US News

CASTRO: DAD WON’T MEET FEDS UNTIL ELIAN CAN LEAVE

The Cuban dad who wants his 6-year-old refugee son sent home from Miami refuses to meet with U.S. officials unless they’re ready to return the boy, Fidel Castro said yesterday.

The hardening of the Cuban position came as Immigration and Naturalization Service officials were set to deliver a letter to Elian Gonzalez’s father, explaining what he needs to do to get his son back and inviting him to meet with INS representatives.

“His reaction is fair,” Castro said of the defiant dad in a message read before tens of thousands of protesters in front of the U.S. diplomatic mission in Havana.

Castro’s message also charged that 31-year-old Juan Gonzalez had been offered $2 million by what he called the “extremist Cuban-American mafia” to move to Miami and stay with Elian there.

Elian was rescued off the Florida coast last month after a boatload of refugees sank, and his mother and 10 others drowned.

His dad wants him to come home, but relatives in Miami who have taken him in say they want to keep him in the United States — sparking a bitter custody fight that has stirred political passions on both sides of the Florida Straits.

U.S. officials acknowledged this week that Elian’s dad has the right to apply for custody under INS regulations — setting the stage for the proposed meeting.

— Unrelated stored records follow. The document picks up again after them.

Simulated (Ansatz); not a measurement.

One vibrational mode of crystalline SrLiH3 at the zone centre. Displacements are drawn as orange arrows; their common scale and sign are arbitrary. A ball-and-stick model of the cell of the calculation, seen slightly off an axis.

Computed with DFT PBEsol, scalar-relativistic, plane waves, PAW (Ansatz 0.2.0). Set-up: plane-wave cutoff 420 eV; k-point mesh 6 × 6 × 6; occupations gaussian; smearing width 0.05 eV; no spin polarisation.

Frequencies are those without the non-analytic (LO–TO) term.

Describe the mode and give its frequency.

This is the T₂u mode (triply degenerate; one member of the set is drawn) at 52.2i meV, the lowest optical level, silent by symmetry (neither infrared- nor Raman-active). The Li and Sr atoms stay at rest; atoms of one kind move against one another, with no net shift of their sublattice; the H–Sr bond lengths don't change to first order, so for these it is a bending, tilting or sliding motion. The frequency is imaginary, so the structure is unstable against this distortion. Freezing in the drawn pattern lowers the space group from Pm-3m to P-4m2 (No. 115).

Meanwhile, President Clinton made his first comments on the volatile case, saying, “I think all fathers would be sympathetic” with Elian’s dad.

“Of course, I’d rather grow up in the United States, but there may be other considerations there.”

When pushed to take sides, he said kids “almost always” are better off with their parents.

But Clinton cautioned against politicizing the boy’s case.

“I don’t think that politics or threats should have anything to do with it,” he said.

Stung by the administration’s softening stand toward the father, Elian’s relatives in Florida said they will seek political asylum for the child.

“We feel young Elian would be in danger in Cuba,” said his great-uncle Lazaro Gonzales.

Elian’s cousin Marisleysis Gonzalez, 21, said, “We know in our hearts that Elian has a better future here, a better everything.

“For now, we are all holding tight, hoping for the best.”

Angered by Clinton’s words and in answer to four straight days of protests in Cuba, thousands of anti-Castro Cubans took to the streets of Miami’s Little Havana to demand the boy be allowed to stay in the United States.

In a related drama, an administration source said the United States is handing over to Cuba five men and a woman suspected of hijacking a Cuban boat at knifepoint in an attempt to reach Florida.

The suspects and two crewmen they took hostage are expected to arrive in Havana today.